Instead the Socceroos went behind and then played with tension chasing. Not for the first time this tournament they were caught unprepared at a set piece, but this time the punishment was maximum.

Expecting a Korean long throw, the Roos switched off momentarily when Korea went short, with three players drawn to Ki Sung-yeung, allowing Lee Kuen-ho to drift in behind the ball-watching Nathan Burns and set up front man Lee Jeong-hyeop for an impressive finish at the near post.

Burns got his starting opportunity here, but his defensive lapse was critical.


While Postecoglou’s changes didn’t really have the desired effect, with Juric and Troisi also missing good chances, and Behich struggling, Stielike pretty much got everything right.

Early on, the work of Ki, Park and Koo in the centre of midfield was excellent, Ki and Koo giving Korea plenty on the ball while Park bossed proceedings until a Burns elbow caught him.

Koo in particular will be missed if he doesn’t recover from what looked a serious arm injury.

But it wasn’t just the midfield where Stielike found winners. The work of his back four was arguably the most convincing of a tournament where they have won three games 1-0.

Meanwhile, Lee Jeong-hyeop caused the Roos defence plenty of issues, eventually leading to Matt Spiranovic earning a yellow card that will see him miss the quarter-final.

Postecoglou now has a bit of work to do to get his players focused and his plans and tactics right for China on Thursday.

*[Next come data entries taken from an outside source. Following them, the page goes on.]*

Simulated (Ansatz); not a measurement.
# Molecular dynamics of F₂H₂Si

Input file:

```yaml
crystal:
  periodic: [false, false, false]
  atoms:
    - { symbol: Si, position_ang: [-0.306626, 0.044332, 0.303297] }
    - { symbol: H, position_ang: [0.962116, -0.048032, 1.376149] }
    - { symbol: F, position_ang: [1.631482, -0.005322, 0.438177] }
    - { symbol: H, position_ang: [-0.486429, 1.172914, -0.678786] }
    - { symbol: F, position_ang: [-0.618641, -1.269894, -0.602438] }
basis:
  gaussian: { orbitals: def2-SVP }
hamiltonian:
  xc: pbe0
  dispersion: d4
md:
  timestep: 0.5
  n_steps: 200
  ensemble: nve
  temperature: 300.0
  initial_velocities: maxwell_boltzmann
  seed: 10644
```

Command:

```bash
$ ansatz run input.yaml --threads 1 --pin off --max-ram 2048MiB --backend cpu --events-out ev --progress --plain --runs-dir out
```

While it seems likely he will revert to his first choice front three of Robbie Kruse, Tim Cahill and Mat Leckie, he also has to decide if McKay has done enough in the past two games and whether Mile Jedinak comes back in for Mark Milligan.

At the back Postecoglou has indicated Alex Wilkinson will come in for Spiranovic, and it’s likely Jason Davidson will put pressure on Behich.


Having five days to recover, and with six or seven changes likely, Postecoglou will have a fresh team, but more important is that the Roos take a no excuses approach, don’t look too far ahead and focus only on China.